Thank you for your consideration.
- D

Sunday, June 7, 2009

The Possibilities are Endless

OK, so yesterday I just kind of gushed over Microsoft's Wii-killer, Project Natal, which was unveiled at E3. Those who don't care much about video games might not be quite so impressed, and that's perfectly understandable. I want to take a few minutes to point out some things which I think that anyone could get excited about. I will be using video games and other tech-toys as take-off points, but as platforms upon which to build legitimately useful stuff.
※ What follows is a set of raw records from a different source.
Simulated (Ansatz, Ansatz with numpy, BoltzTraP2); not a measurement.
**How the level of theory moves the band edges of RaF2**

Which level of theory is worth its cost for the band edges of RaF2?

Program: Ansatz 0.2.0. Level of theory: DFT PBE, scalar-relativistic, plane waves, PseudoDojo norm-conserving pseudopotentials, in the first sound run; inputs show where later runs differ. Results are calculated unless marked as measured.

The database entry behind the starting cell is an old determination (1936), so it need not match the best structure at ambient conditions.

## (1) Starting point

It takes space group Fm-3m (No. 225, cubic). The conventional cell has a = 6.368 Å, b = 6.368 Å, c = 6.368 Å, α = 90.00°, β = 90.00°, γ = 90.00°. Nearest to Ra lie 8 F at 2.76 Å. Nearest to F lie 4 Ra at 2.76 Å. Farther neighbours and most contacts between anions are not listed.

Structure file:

Forget about Wii Fit - if Natal can recognize a drawing in your hand and recreate it in the game world, just use a play sword and you could have the most realistic swordfighting game ever. Or you could learn martial arts. One of the demos showed someone blocking balls like some kind of super-goalie - why not be the outfielder and catch the baseball (if you're into that)? With the voice recognition, you could create a magic system that relied on key words and rhyme schemes - with the biometrics, it could rely on hand gestures from the simple to the ornate. Or, if you're more practically-minded, you could learn sign-language. Or a foreign language (though these games already exist, I think that Natal would be a significant technological improvement to the general mechanism).

But this is child's play - peripherals are where it's at. I have a Wacom tablet, years old, which has a mouse and a pen. These are not powered peripherals, though: the tablet itself monitors whichever peripheral is being used at the time, and reacts to changes that I make. The pen and mouse themselves are mere props - the tablet is what does the work. Peripherals could, with very similar technology, be modular, instructive, and cheap! Learn anatomy and physiology from the comfort of your own home from a mannequin complete with internal organs. Learn how to operate complex machinery such as cranes or airplanes with control consoles. Hell, musical instrument controllers wouldn't have to be dumbed down any more - just get an accurate replica made from cheap plastic, follow the on-screen directions and the game will monitor your progress, and you could actually learn to play the guitar, or the flute, or the theremin, just like the current batch of games teach you how to actually sing and play drums (well, electronic drums, but you still can't dumb down the drums that much). Even better, the game could teach you scales, theory, anything you wanted to know about the instrument (not just entire songs, but really how to play the instrument). Once you've learned the song with the peripheral, get the real insturment and you can get silent on-screen instructions. If your friends do the same, you could form an actual rock band and practice like this.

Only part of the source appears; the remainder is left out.